What is the spend-based method, you ask?


The spend-based method is used to assess the greenhouse gas emissions arising from a purchased good or service based on the amount spent on it by a person and/or a company.


A bit of spend-based background


It is derived from Environmentally Extended Input-Outputs (EEIO) models. This method is based on Input-Output analysis, a macroeconomic analytical framework developed by Professor Wassily Leontief in the late 1930s to understand the interdependencies between different economic sectors or industries and to estimate the impacts of positive or negative economic shocks. This analysis is based on input-output tables which depict rows and columns of data that quantify the supply chain for all the sectors of an economy.


Three types of impacts are modelled in an Input-Output analysis: direct, indirect and induced impacts. Professor Leontief extended this framework to cover environmental impacts in the 1970s and won a Nobel Prize for his contribution to economics in 1973. Thanks to this framework, multiple input-output tables (think of them as the ‘production recipes’ for a good or service) are now publicly available and databases of “financial emissions factors” have been created. These factors convert the amount spent on buying a specific good or service into greenhouse gas emissions.


So, how does EEIO work?


The basic concept of the EEIO is to use an input-output matrix that shows flows, usually monetary, between economic sectors in order to evaluate the upstream environmental impacts associated with downstream economic consumption and the embodied environmental impacts in traded goods. Let’s have a look at how the Environmentally Extended Input-Output (EEIO) method would work for a business buying machinery and equipment:

  • The first step is to identify and calculate all the inputs required from all economic sectors to create £1 of output of machinery and equipment (e.g. £x amount of fabricated metal, £x of insurance). This is where Professor Leontief’s work comes in handy.

  • Then the emissions for each of these inputs (e.g. metal, insurance etc) are calculated.

  • With these two figures, the financial emissions factors, amount of emissions per £1 of output of machinery, can be calculated (e.g. Let’s say, 0.1 kgCO2e per £ spent).

  • Finally, you measure your total emissions by multiplying the financial emissions factors by the total amount spent (e.g. So, when your company spends £100,000 on machinery, that would be 10,000kg CO2e).

EEIO provides a rapid mechanism for a person or a company to understand the emissions associated with the things they buy.

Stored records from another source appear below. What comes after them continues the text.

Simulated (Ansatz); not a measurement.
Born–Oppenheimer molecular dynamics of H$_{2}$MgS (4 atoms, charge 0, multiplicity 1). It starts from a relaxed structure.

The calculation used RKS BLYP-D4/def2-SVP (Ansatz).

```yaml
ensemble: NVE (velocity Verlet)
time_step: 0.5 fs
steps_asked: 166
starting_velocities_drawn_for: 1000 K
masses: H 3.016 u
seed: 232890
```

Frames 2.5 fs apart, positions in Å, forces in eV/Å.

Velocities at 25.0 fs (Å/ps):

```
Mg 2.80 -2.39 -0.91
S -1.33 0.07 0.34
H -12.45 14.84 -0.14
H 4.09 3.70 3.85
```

The defence: 3 redeeming qualities of the spend-based carbon method


Spend-based data is easy to get


Companies often struggle with data collection when they want to assess their carbon footprint. With the spend-based method, data can easily be found by companies. Financial spend is already collected for accounting purposes. It is reasonably well organised and at a company’s fingertips, allowing organisations to rapidly assess their carbon emissions.

The spend-based method is comprehensive


Input-output models have been built to deal with economic flows’ complexity and interdependencies. This means financial emissions factors are quite comprehensive, taking into account a multitude of inputs (and therefore emissions) from different economic sectors.

The spend-based method helps to prioritise efforts


Using the spend-based method helps organisations to rapidly identify carbon hotspots (spend areas that are associated with the highest carbon emissions). This is useful to prioritise decarbonisation efforts and focus on suppliers that have a large impact on carbon emissions.

The prosecution: 3 shocking revelations about the spend-based carbon method


The spend-based method is averagely average


Spend-based methods uses average of averages to be able to distil the complexity of all those economic flows. It will not be using accurate data based on a specific transaction between two companies. Instead, it is based on industry-wide averages. It will therefore not give an accurate measure of a company’s emissions associated with purchasing goods and services. You can read more about using average data in carbon accounting here.

The spend-based method puts too much weight on price


Image you did a really good deal with your supplier, after a hardcore negotiation, and manage to reduce the price. If you use the spend-based method to measure the carbon emissions associated with this purchase, the lower price you negotiated would lead to a lower carbon footprint. Yet the quantity would remain the same. It would not accurately reflect your actual carbon emissions.

The spend-based method isn't action-oriented


The point of assessing your carbon impact is to do something about it. But using the spend-based method gives you insufficient detail to guide or track carbon reduction actions. To reduce your carbon emissions with the spend-based method, you could buy less (which is, to be fair, a carbon-positive action, but not necessarily one your business can undertake), buy different types of things (not always possible unless you change your business model), or pay less for the same good/service (which in reality would not impact your carbon emissions).

All carbon accounting models are wrong, but all have a purpose


The spend-based model is not the only carbon accounting model to have its benefits and flaws. There are three alternative model to assessing emissions:

  • Proxy models for usage (e.g. the average fuel used by a typical business vehicle, or average power used per sqm of a typical building).

  • Actual usage (e.g. units of measurement for a specific asset or activity, like kWh of energy, distance travelled or litres of fuel used) set against typical carbon intensities.

  • Supplier-specific such as assigning an emissions value to how much something has been used based on who produced or provided it (e.g. a particular supplier’s energy provision, or the embodied carbon in one producer’s laptops).

All of these methods, including the spend-based method have something in common: none are really measuring carbon emissions, they are always modelling them. And all these methods have their use when assessing a business’ carbon footprint.


How does xtonnes manage carbon emissions modelling?


At xtonnes, we’ve always been a bit suspicious of the spend-based method, because we are very attached to action-driven data. It is why our software allows you to use different methods to assess your carbon emissions.


Nevertheless, the spend-based method is a great screening tool for deciding where to put data collection efforts when measuring Scope 3 emissions (both to inform supply chain mapping and to provide early insights during new product development).


It should be used with other methods to maximise impact. Using different methods is always challenging but necessary– so that’s something we’ve worked hard to incorporate into the xtonnes software!